Joel Fink operates a business called "Spam Private Eye" where he reviews his clients' "junk" emails and identifies ones that might violate California's anti-spam law [and can thus support lawsuits seeking statutory damages -EV]. In July 2023, the California Bureau of Security and Investigative Securities (the "Bureau") cited Fink for acting as an unlicensed private investigator.

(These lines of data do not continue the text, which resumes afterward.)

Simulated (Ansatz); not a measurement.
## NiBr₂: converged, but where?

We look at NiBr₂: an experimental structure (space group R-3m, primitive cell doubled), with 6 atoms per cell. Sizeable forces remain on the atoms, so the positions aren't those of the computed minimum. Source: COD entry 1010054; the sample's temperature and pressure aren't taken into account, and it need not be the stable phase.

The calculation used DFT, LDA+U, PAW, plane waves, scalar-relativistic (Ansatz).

The court concluded that the regulation was "a content- and viewpoint-neutral regulation of professional conduct" and thus "subject to rational basis review, requiring only a showing that the licensing requirements are rationally related to Fink's fitness to conduct his business." But, though "[t]hat is a low bar," "the private investigator licensure law fails to clear that low bar as applied to [Fink]":

Specifically, he has shown a gross mismatch between the highly burdensome requirements of the licensing regime, which require him to undertake 6,000 hours of largely unrelated training, and the State's marginal interest in regulating his review of his clients' "junk" emails, which are highly unlikely to be sensitive.

As a result, the court issued a preliminary injunction against the Bureau's applying the law to Fink, reasoning:

The district court in Cornwell v. Hamilton (S.D. Cal. 1999) addressed a similar as-applied constitutional challenge to a licensing scheme under California law, and the Court finds the reasoning in that case persuasive. The plaintiff in Cornwell was an African hair braider who asserted that she should be permitted to lock hair for compensation without fulfilling California's cosmetology licensing requirement. Becoming a licensed cosmetologist required undergoing a 1600-hour cosmetology curriculum and passing a licensing exam. In granting the plaintiff's motion for summary judgment on her Due Process and Equal Protection claims, the district court found that the plaintiff could not "reasonably be classified as a cosmetologist as it is defined and regulated presently," and "[e]ven if [she] were defined to be a cosmetologist, the licensing regimen would be irrational as applied to her because of her limited range of activities," which overlapped only minimally with the types of activities covered in the state's principal training curriculum and examination.

Here, Fink is likely to show that, as in Cornwell, the private investigator licensure law as applied to him would be irrational given the limited scope of his "investigative" activities. To become a licensed private investigator, Fink is required to have at least three years of experience in "investigation work," which is narrowly defined to include work as: (1) a sworn law enforcement officer; (2) military police; (3) an insurance adjuster; (4) a person employed by either a licensed private investigator; (5) a person employed by repossessors in limited capacities; (6) an arson investigator; (7) an investigator for a public defender; and (8) an investigative journalist. Fink would also have to pass an examination, which covers topics including: conducting interviews, asset searches, and surveillances; performing background checks and due diligence analyses; tracking individuals to locate missing or hard-to-find persons; evaluating incident scenes to gather factual evidence related to damage, loss, or injury; preparing for and providing litigation support; and participating in court proceedings.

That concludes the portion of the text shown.